OK, so I can paste big chunks of text in various languages into my blog, thanks to the good folks at e-sword.net. Perhaps, though, it's time to return to the original spirit of this blog, and take apart a single Turkish sentence in order to savor its linguistic delights.
Mar 16:3 Aralarında, "Mezarın girişindeki taşı bizim için kim yana yuvarlayacak?" diye konuşuyorlardı.
And, a word list:
- Aralarında -- Among themselves. ara -- directs the reader's attention to the surroundings. lar -- the plural suffix. ında -- the "while" (at the time of) suffix.
- Mezarın girişindeki -- when we get to the tomb. Mezar -- tomb. Girmek -- to go to. To enter.

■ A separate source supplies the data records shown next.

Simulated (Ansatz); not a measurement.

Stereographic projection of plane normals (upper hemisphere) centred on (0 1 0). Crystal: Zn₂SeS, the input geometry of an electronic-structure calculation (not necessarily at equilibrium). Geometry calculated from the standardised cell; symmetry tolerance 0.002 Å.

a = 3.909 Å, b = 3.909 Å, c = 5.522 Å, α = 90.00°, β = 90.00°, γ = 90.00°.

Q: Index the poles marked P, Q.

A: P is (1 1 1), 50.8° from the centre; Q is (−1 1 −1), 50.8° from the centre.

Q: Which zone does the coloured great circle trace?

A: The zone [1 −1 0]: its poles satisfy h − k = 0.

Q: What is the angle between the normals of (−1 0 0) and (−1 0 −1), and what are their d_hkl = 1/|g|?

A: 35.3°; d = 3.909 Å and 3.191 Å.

- taşı -- rock, with direct object suffix
- bizim için -- for us. için is one of those fascinating postpositions, words placed directly after the word they affect, even as English prepositions go ahead of such words.
- kim -- who? Unlike other languages I could name, such as French, Turkish does not have throwaway syllables. Here we have the central point of the conversation. Who can, or is willing to, to do something that these speakers urgently want done?
- yana -- to the side. "yan" is a strange little word that is never, to my knowledge, found on its own, but only in combined or inflected forms.
- yuvarlayacak -- future tense, third person singular, to roll.
- diye -- speaking (Turkish readers are invited to correct me at any point when I miss the point!)
- konuşuyorlardı -- they were saying to one another. konuşmak -- to converse. -uyor -- continuous action indicator. -lar- -- plural indicator. -dı -- past definite tense indicator.
OK, so the Turks are a likeable people, given my small sample size, and from what others say. And Turkish is a fascinating language that snaps together predictable suffixes, like Lego blocks of different colors, to assemble single words and pithy phrases that carry a lot of linguistic weight. I hope this blog will encourage more readers to get to know Turks and Türkçe.